Similar accusations of mistreatment and neglect could just as easily have been laid against the government itself.3

Colonel Cody was recalled from Europe, along with his entire Indian contingent, to answer the allegations which had been laid against him. After various hearings, the Washington authorities were eventually satisfied with his defence.

A curious inversion now manifested itself. Quite fortuitously, the main body of the Indians, who were apparently loyal to Buffalo Bill and made no complaint about the treatment they had received from him, arrived back on Pine Ridge reservation right on cue for the serious troubles which erupted from November 1890 until the middle of January 1891. Probably to everyone’s surprise, almost to a man they took the side of the government against the ghost dancers, and enlisted as scouts and reservation police. These same men played an indispensable part in restoring peace through negotiation and in securing the inevitable surrender of the ‘hostiles’ on 15th January. In doing so, they also secured the Wild West show’s redemption.

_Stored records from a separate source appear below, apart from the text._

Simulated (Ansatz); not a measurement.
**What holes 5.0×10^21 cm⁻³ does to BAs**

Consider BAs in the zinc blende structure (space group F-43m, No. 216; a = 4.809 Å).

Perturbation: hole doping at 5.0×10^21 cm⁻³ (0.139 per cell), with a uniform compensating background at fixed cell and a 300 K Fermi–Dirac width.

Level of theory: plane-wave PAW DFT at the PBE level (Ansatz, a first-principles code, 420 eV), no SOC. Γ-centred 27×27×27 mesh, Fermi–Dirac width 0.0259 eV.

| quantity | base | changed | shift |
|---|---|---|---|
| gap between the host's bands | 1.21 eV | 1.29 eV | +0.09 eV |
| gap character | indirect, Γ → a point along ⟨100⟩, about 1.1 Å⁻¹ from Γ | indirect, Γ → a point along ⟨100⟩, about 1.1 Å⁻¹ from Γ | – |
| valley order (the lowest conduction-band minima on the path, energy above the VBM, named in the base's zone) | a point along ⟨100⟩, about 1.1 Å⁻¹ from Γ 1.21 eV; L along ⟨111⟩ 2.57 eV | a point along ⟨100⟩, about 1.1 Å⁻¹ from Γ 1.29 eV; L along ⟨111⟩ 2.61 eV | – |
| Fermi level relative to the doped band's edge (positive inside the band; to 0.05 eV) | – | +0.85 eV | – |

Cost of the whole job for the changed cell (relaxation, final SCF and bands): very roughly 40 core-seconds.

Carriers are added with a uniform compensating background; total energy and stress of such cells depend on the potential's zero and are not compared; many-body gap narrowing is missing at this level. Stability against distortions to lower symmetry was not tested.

Having witnessed the strength and permanence of the white man’s world for themselves, these men had grasped the futility of continued resistance. A further motivation was that they did not wish to lose their chosen livelihood and were therefore as anxious as anyone to remove the conditions which threatened the survival of the Wild West show.

Buffalo Bill was no longer swimming against the tide. The military and political establishment had grasped that the Wild West, for all the ostensible unredeemed savagery of its Indian performers, was nonetheless a powerful force for their civilisation. Against all previous expectations, Buffalo Bill was encouraged to return to Europe with a fresh company of Indians, which included twenty-three of the twenty-seven hostages held at Fort Sheridan. It was anticipated that a tour with Buffalo Bill would have the same civilising effects which the experience had exerted upon their predecessors and, in addition, the opportunity to put the principal mischief-makers well out of harm’s way was unanswerable. A further consideration was that the former inmates of Fort Sheridan could now earn a living for themselves and their families, instead of having to be maintained indefinitely at the expense of the government.

Nonetheless, the howls of protest from the ‘Reformers’, who continued to demand the permanent suppression of the Wild West show, were still ongoing even after Buffalo Bill and his company were in the mid-Atlantic, thus placing themselves beyond all practicable prospect of recall.

It has to be remarked that Dr Maddra’s selection of photographs is somewhat pedestrian and that this inevitably limits the impact of her work. Of sixteen images, eleven were obtained (or at least readily available) from the Buffalo Bill Center of the West (formerly the Bufalo Bill Historical Center) and of these four were extracted from the official programme for the 1891-92 season. There are several other images which I suspect she would like to have had, for example the studio photo of Kicking Bear in Glasgow which has recently come to light but which she was presumably unaware of. However, I have no doubt that the photograph of Short Bull in his later years (c. 1909), dressed in a ghost shirt (this provides the cover image), which she acquired from the Museum für Völkerkunde, Hamburg, answers her purposes ideally and therefore represents a coup upon which it would be churlish not to congratulate her.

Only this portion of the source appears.